It was at that point that Dmytro called. Sofiya in particular was scared to move yet again, but the couple did not want to stay in Germany – they felt that they would be able to establish a more normal life in the UK. They didn’t know how long the war would go on and as Alex said, “We wanted to think we could have a future.”  In late January 2023, Alban greeted Alex and Sofiya with open arms, to begin their life in the UK.

“Life is a mosh pit”

“Relax and follow your instincts. Relish the change. Life is a mosh pit. Bounce around in the mosh pit.”

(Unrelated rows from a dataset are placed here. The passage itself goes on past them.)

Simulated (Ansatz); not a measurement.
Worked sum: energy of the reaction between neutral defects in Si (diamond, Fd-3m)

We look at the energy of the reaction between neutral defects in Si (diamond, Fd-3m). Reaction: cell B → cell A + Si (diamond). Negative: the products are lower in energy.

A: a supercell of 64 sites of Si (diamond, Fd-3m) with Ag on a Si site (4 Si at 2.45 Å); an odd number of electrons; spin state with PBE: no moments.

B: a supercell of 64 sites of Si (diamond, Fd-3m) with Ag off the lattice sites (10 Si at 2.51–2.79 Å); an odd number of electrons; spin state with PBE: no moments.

As Alex and Sofiya approach their 2-year anniversary as a couple at the end of February, they are hopeful. Alex feels that “the UK is a good opportunity. I speak English. I understand the people.” They feel incredibly fortunate to be living with Alban with whom they can learn about one another’s culture and languages. “We now have a UK grandfather and friend. He is cool and supportive. It has been a great experience.” They eat together each evening and talk about everything from politics to movies to music.

The trio laughed about cultural communication idiosyncrasies. With his Ukrainian candour, early on Alex said to Alban, “please be direct with me. I won’t understand you otherwise.” Other than that, there are few ‘house rules’. Alban said that “I’m not a rules guy. I negotiate life through humour” which seems to be serving them well. “As long as each of us live as if it’s our own home, it’s not hard.”

Speaking of her future plans, Sofiya says: “We want to say thank you – to Alban and to Refugees at Home. We now have the ability to think about the future.  Up until now, we were just trying to think about the next day, the next hour. And now, step by step, we can think into the future.”

“I feel more alive than I have in years” says Alban. His advice to anyone thinking of hosting is “Relax and follow your instincts. Relish the change. Life is a mosh pit. Bounce around in the mosh pit.”